Brady West - A Novel Methodology for Improving Applications of Modern Predictive Modeling Tools to Linked Data Sets Subject to Mismatch Error -JPSM MPSDS Seminar
views
comments
Brady T. West is a Research Professor in the Survey Methodology Program, located within the Survey Research Center at the Institute for Social Research on the University of Michigan-Ann Arbor (U-M) campus. He earned his PhD from the Michigan Program in Survey and Data Science in 2011. Before that, he received an MA in Applied Statistics from the U-M Statistics Department in 2002, being recognized as an Outstanding First-year Applied Masters student, and a BS in Statistics with Highest Honors and Highest Distinction from the U-M Statistics Department in 2001. His current research interests include the implications of measurement error in auxiliary variables and survey paradata for survey estimation, selection bias in surveys, responsive/adaptive survey design, interviewer effects, and multilevel regression models for clustered and longitudinal data. He is the lead author of a book comparing different statistical software packages in terms of their mixed-effects modeling procedures (Linear Mixed Models: A Practical Guide using Statistical Software, Third Edition, Chapman Hall/CRC Press, 2022), and he is a co-author of a second book entitled Applied Survey Data Analysis (with Steven Heeringa and Pat Berglund), the second edition of which was published by CRC Press in June 2017. He was elected as a Fellow of the American Statistical Association in 2022.

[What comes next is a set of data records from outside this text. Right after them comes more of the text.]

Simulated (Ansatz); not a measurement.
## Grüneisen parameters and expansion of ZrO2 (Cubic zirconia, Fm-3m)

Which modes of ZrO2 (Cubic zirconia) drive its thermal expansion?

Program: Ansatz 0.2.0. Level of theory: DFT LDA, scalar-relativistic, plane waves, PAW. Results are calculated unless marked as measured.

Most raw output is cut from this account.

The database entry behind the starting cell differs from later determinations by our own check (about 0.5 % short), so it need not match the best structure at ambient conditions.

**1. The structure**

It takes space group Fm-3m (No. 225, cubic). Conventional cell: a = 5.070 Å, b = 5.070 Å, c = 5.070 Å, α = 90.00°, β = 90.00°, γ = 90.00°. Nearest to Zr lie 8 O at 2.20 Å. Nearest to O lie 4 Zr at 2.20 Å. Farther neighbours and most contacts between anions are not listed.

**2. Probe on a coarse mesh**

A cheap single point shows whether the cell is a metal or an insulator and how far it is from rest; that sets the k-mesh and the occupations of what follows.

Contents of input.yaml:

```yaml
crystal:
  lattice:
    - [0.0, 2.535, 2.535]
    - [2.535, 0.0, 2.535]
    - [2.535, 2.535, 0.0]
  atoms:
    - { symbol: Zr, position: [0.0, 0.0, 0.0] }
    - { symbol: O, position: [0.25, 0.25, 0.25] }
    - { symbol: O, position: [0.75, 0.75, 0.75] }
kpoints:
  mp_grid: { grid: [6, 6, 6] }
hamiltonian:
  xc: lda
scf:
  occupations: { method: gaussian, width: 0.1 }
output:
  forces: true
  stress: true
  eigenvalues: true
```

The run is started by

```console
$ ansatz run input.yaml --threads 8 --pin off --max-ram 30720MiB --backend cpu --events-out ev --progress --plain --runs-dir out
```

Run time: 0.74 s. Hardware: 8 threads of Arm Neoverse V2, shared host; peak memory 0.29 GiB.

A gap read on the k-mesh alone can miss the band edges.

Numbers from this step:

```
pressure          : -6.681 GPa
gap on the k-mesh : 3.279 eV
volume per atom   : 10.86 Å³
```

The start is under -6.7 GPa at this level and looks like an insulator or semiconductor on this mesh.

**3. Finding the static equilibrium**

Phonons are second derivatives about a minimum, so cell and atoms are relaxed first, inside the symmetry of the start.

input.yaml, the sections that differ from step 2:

A Novel Methodology for Improving Applications
of Modern Predictive Modeling Tools to Linked Data Sets Subject to Mismatch
Error
In recent years, the rise of social media platforms such as Twitter/X has provided social scientists with a wealth of user-content data, and there has been renewed interest in the utility of administrative records for increasing survey efficiency. Combining social media data, administrative records, and survey data has the potential to produce a comprehensive source of information for social research. These data are often collected from multiple sources and combined by probabilistic record linkage. For the analysis of these linked data files, advanced machine learning techniques, such as random forests, boosting, and related ensemble methods, have become essential tools for survey methodologists and data scientists. There is, however, a potential pitfall in the widespread application of these techniques to linked data sets that needs more attention. Linkage errors such as mismatch and missed-match errors can distort the true relationships between variables and adversely alter the performance metrics routinely output by predictive modeling techniques, such as variable importance, confusion matrices, RMSE, etc. Thus, the actual predictive performance of these machine-learning techniques may not be realized. In this presentation, I will describe a new general methodology designed to adjust modern predictive modeling techniques for the presence of mismatch errors in linked data sets. The proposed approach, based on mixture modeling, is general enough to accommodate various predictive modeling techniques in a unified fashion. I evaluate the performance of the new methodology with simulations implemented in R. I will conclude with recommendations for future work in this area.